Is the US Heading for 'Developing Nations' Inequality Levels?
By Paul Harris, The Observer UK
Posted on July 30, 2007
http://www.alternet.org/story/57727/
On the surface, Mark Cain works for a time-share company. Members pay a one-off sum to join and an annual fee. They then get to book holiday time in various destinations around the globe.
But Solstice clients are not ordinary people. They are America's super-rich and a brief glance at its operations reveal the vast and still widening gulf between them and the rest of America.
Solstice has only about 80 members. Platinum membership costs them $875,000 to join and then a $42,000 annual fee. In return they get access to 10 homes from London to California and a private yacht in the Caribbean, all fully staffed with cooks, cleaners and "lifestyle managers" ready to satisfy any whim from helicopter-skiing to audiences with local celebrities. As the firm's marketing manager, Cain knows what Solstice's clientele want. "We are trying to feed and manage this insatiable appetite for luxury," Cain said with pride.
America's super-rich have returned to the days of the Roaring Twenties. As the rest of the country struggles to get by, a huge bubble of multi-millionaires lives almost in a parallel world. The rich now live in their own world of private education, private health care and gated mansions. They have their own schools and their own banks. They even travel apart -- creating a booming industry of private jets and yachts. Their world now has a name, thanks to a new book by Wall Street Journal reporter Robert Frank which has dubbed it "Richistan." There every dream can come true. But for the American Dream itself -- which promises everyone can join the elite -- the emergence of Richistan is a mixed blessing. "We in America are heading towards 'developing nation' levels of inequality. We would become like Brazil. What does that say about us? What does that say about America?" Frank said.
In 1985 there were just 13 US billionaires. Now there are more than 1,000. In 2005 the US saw 227,000 new millionaires being created. One survey showed that the wealth of all US millionaires was $30 trillion, more than the GDPs of China, Japan, Brazil, Russia and the EU combined.
The rich have now created their own economy for their needs, at a time when the average worker's wage rises will merely match inflation and where 36 million people live below the poverty line. In Richistan sums of money are rendered almost meaningless because of their size. It also has other names. There is the "Platinum Triangle" used to describe the slice of Beverly Hills where many houses go for above $10m. Then there is the Jewel Coast, used to describe the strip of Madison Avenue in Manhattan where boutique jewelry stories have sprung up to cater for the new riches' needs. Or it exists in the MetCircle society, a Manhattan club open only to those whose net worth is at least $100m.

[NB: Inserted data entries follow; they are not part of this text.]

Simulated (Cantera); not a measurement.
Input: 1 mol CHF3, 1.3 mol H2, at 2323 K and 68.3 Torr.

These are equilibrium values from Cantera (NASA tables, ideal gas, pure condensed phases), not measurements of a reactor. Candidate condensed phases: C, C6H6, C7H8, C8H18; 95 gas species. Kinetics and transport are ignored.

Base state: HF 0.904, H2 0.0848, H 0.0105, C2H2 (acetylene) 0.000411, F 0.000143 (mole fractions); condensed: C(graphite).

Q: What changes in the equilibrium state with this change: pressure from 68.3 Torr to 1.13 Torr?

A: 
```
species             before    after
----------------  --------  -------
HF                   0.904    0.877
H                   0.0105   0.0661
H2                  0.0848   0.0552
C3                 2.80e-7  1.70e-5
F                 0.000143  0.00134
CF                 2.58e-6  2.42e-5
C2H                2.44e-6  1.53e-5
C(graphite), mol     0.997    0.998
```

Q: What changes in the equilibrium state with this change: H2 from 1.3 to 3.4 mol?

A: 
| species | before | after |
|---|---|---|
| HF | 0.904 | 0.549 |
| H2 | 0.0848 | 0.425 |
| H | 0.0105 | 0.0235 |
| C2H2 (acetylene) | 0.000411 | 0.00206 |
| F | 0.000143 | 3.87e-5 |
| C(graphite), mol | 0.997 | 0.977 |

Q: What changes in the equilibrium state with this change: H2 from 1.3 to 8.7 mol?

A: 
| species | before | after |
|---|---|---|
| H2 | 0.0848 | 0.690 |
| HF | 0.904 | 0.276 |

The reason behind the sudden wealth boom is, according to some experts, the convergence of a new technology -- the internet and other computing advances -- with fluid and speculative markets. It was the same in the late 19th century when the original Gilded Age of conspicuous wealth and deep poverty was spawned by railways and the industrial age. At the same time government has helped by doling out corporate tax breaks. In the 1950s the proportion of federal income from company taxes was 33 per cent, by 2003 it was just 7.4 percent. Some 82 of America's largest companies paid no tax at all in at least one of the first three years of the administration of President George W. Bush.
But who are the new rich? Some of the names are familiar, Microsoft tycoon Bill Gates and savvy stock investor Warren Buffett. But most are unknown, often springing from the secretive world of financial hedge funds. Men like James Simons, who took home compensation of $1.7bn last year. Last year the 25 top earning hedge fund bankers in the US earned an average of $570m each. The average US household income is $50,000.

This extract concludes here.